Trouble Shooting

Overview

If you experience troubles with running PySAGES take a look at these known problems. Here we explain issues that appear during the use of PySAGES and how you can troubleshoot them.

We hope these are helpful, but if you do not find a solution to your problem, consider reaching out to us by opening an issue on GitHub.

  • My GPU simulation is significantly slower with PySAGES than just with the backend.
    • Make sure JAX can run on the GPU. Check here of how to install JAX with CUDA support. If your script output contains the line :WARNING:absl:No GPU/TPU found, falling back to CPU. (Set TF_CPP_MIN_LOG_LEVEL=0 and rerun for more info.) JAX is not properly running on the GPU.

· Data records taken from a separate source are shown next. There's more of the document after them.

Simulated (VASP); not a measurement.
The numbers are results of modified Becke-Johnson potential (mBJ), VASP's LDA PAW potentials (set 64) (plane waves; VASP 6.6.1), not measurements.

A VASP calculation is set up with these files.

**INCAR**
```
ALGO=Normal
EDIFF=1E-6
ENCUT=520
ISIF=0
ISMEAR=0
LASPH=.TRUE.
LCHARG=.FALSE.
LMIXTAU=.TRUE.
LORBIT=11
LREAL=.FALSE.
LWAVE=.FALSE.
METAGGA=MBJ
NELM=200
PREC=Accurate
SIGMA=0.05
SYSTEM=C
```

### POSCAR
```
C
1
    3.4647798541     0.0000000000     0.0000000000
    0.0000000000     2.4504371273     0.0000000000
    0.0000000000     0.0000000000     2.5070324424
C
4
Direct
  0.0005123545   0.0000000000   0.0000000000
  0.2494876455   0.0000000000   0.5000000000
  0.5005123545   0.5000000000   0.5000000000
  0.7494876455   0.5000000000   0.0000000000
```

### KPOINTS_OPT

    • Make sure that for each simulation task (aka GPU or MPI rank) at least 4 CPUs are visible to the process. JAX requires this to run extra processes for JIT compiling. Otherwise, the GPU execution can be interrupted by JAX slowing computation. In a slurm environment the option --cpus-per-gpu=4 can be passed to sbatch scripts and srun. With OpenMPI you can specify mpiexec -np 1 --map-by slot:pe=4 python sages.py.

    • Some collective variables can be expensive in the calculation in general or in gradient calculation, this can lead to slow simulations and or long JIT compilation times. For troubleshooting try running with pysages.methods.Unbiased, which does not use gradient calculations. Or try a different collective variable that is known to be simple, like pysages.colvars.Component.

  • A PySAGES function cannot be launched and it errors with explaining that a function cannot be dispatched.
    • We are using plum to dispatch functions with different arguments. Similar to C++ function overloading this happens by comparing the types (and number) of arguments to implemented functions. So make sure that your arguments are of the correct type. A common source of error is passing a numpy array, where a list is expected, or a float where an integer is expected. Plum does not try to cast your arguments into the correct types automatically.

  • My HOOMD-blue 2.X simulation crashes with segfault at the beginning of the simulations.
    • Re-initializing the simulation context in the generate_context ends with a segfault.:

      context = hoomd.context.SimulationContext()
      with context:
        hoomd.context.initialize()
        ...
      

      Should be replaced by:

      hoomd.context.initialize()
      context = hoomd.context.SimulationContext()
      with context:
        ...
      
  • My MPI simulation executes the ranks/replicas on the same GPU, even as one GPU per rank is available. * This failure can be related to a mismatch between the MPI version that launches the application and the MPI version your mpi4py module was built against. Checkout out note about this here.

  • For my MPI simulations, every rank executes all tasks instead of splitting up the simulation load between ranks as desired. * Similar to the note before, this can be caused by a mismatch of MPI implementation, check here for more details.